Awareness is a numbers game. Look at how the media sales team proposal delivers reach and frequency. Put simply, the more customers who see your advertising and the more often they see it, the more impact it’ll have. 

This is where the agency expertise comes in. They’ll evaluate the media sales team proposal and help you understand if (a) it’ll meet your objectives and (b) you’re getting a good deal. 

They should also help you optimise the spend. At a certain level of spend, your media budget will start to have diminishing returns. They should help you identify the most effective and efficient level of spend. 

You want the best return on your media investment. That’s ideally what you look for in media sales team pitches. That’s what should wow you the most. 

Unfortunately, it’s not the only way media sales teams try to wow you. You need to watch out for the ones that try to wow you with something other than hitting your business objectives.

The ones that try to wow you with style

Media selling is big business. The money that comes comes from selling media pays for the content. It pays for the TV shows we watch, the magazines we read and the websites we visit. That content pulls in the audience. And with an audience, the media owner can sell the media space around the content to customers like you.

That means media companies have access to great content experts. They know how to put on a show and how to tell a great story. And they use that expertise when they sell to you.

They’ll typically roll out a show reel for all the coming soon TV shows. These reels are professionally produced and make the content look amazing. Of course they do. 

It feels exciting to have this inside view of what’s going to be on TV before everyone else.

But here’s the thing.

It’s actually not that relevant to your content, to your advertising.

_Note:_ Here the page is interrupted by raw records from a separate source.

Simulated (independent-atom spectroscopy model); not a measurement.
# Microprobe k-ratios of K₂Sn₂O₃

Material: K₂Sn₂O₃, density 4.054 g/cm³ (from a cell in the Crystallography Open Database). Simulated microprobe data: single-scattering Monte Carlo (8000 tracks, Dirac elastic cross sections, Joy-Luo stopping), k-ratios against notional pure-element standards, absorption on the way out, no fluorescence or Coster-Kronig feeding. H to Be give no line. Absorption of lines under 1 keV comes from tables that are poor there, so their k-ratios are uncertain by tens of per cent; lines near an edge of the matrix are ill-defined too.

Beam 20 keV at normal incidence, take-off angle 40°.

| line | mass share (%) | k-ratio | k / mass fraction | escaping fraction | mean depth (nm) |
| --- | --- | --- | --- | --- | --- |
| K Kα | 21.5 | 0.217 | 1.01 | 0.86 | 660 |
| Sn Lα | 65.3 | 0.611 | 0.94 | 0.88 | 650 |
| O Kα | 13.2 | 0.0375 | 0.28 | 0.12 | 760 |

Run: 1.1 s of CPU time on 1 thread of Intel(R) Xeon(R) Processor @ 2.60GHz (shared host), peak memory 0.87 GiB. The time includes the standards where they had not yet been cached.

The audience won’t connect your advertising with the media owner’s content. It’s only really relevant in building your confidence the media will reach the right audience. Look at the media numbers harder than you look at the media content. The numbers matter more in finding your target audience.

Plus, let’s be honest, all media owners will have some content that hits your target audience. Yes, some shows are bigger than others. But overall, viewing figures tend to even out over time. Don’t let the style wow factor distract you from delivering your business objectives.

The ones that try to wow you with social connections

The media sales team is often full of extroverts. They like to be sociable. And they’ll often use this sociability when trying to win the pitch. 

As the client, you suddenly find yourself being treated like some sort of celebrity VIP. You get invites to exclusive events and activities as part of the media deal.

This invites might be professional – e.g. an invite to an exclusive presentation or conference – or more fun and personal – e.g. tickets to major sporting or music events.

Inside a concept hall, lots of confetti flying in air, with audience reaching out their hands towards it

This sort of social glad-handing goes on a lot, though not as much as it used to. More people these days see it as ethically questionable. Not quite bribery. But not far off either. 

It’s the business’s money after all. So, media spend should be on what’s best for the business. Not for the individuals who control the budget.

What’s best for the business isn’t the style or social aspects of meeting the media sales team. It’s what they can do for your business that counts.

Wow you with business results

So, fun as the style and social aspects of meeting the media sales team is, they’re not what matters in the long-run. Business results matters when you’re spending your media budget.

The best media sales teams give you confidence their channels pull in the right audience. And that you’ll hit your business objectives if you work with them. 

Awesome media sales teams give you data showing clear reach and frequency. They share benchmarks of what similar media activity has done for other businesses. They work with you to set goals and measures to track on your performance dashboard.  

The best media sales teams commit to minimum levels of audience delivery. If they don’t reach those levels, they make up the difference. 

They aim to understand your business and pitch a plan that will deliver your objectives. You need to be confident in that plan, so probe them on the details. Ask questions. Remember, there’s always other places to buy media space. It’s your decision. You have the power here. 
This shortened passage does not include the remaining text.